It is suggested by indemnitor that the injuries sustained in this case were not connected directly with the prosecution of the work for which indemnitor was engaged; however, the provision of indemnity under discussion does not make that a condition of liability, as in Stern v. Larocca, supra. The court in Stern hypothesized a set of facts where an agent of the owner, by an act of negligence not in the prosecution of the work, injured one of contractor's workmen, and the court concluded that indemnification would not exist, not because of the owner's negligence but due to the fact that such contingency could not be fairly characterized as within the contemplation of the parties and within the language embracing accidents occurring "by or on account of the prosecution of the work."
Contracts of indemnity between contractors and owners, where the indemnitee's negligence is the proximate cause of the damage, should be scrutinized carefully; it should never be presumed that the indemnitor intended to assume the liability unless the contract puts it beyond doubt by express stipulation. Dingledy Lumber Co. v. Erie R. Co. , 102 Ohio St. 236, 131 N.E. 723 (Sup. Ct. 1921). Such a liability is regarded to be hazardous and the character of the indemnity is unusual and extraordinary. Perry v. Payne, supra.
Nevertheless, the court should give such a contract its sanction, the same as it would any other business contract where the liability is clearly expressed. Stern v. Larocca, supra.
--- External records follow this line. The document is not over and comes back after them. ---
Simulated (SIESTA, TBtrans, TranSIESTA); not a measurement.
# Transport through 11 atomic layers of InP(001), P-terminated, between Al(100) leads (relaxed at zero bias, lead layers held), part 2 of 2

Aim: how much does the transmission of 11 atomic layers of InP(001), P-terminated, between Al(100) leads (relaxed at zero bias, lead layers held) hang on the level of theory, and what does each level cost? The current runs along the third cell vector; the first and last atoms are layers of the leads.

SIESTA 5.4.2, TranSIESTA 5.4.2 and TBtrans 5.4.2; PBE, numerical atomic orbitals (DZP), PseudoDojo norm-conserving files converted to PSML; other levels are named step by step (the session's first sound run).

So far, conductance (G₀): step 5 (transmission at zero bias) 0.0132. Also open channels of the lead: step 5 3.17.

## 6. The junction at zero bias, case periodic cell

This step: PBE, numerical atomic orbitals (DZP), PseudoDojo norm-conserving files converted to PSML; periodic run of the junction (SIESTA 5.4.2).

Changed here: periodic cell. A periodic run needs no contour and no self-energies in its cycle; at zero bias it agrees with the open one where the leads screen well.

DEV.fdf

The language in this indemnity agreement appears to be clear, explicit and unequivocal, and justifies the conclusion that the parties agreed that the negligence of the owner-indemnitee Owens would not relieve the contractor-indemnitor Pangia of responsibility for indemnification.
Judgment for third-party plaintiff, Owens, against third-party defendant, Pangia, in the amount of $1,000 and costs.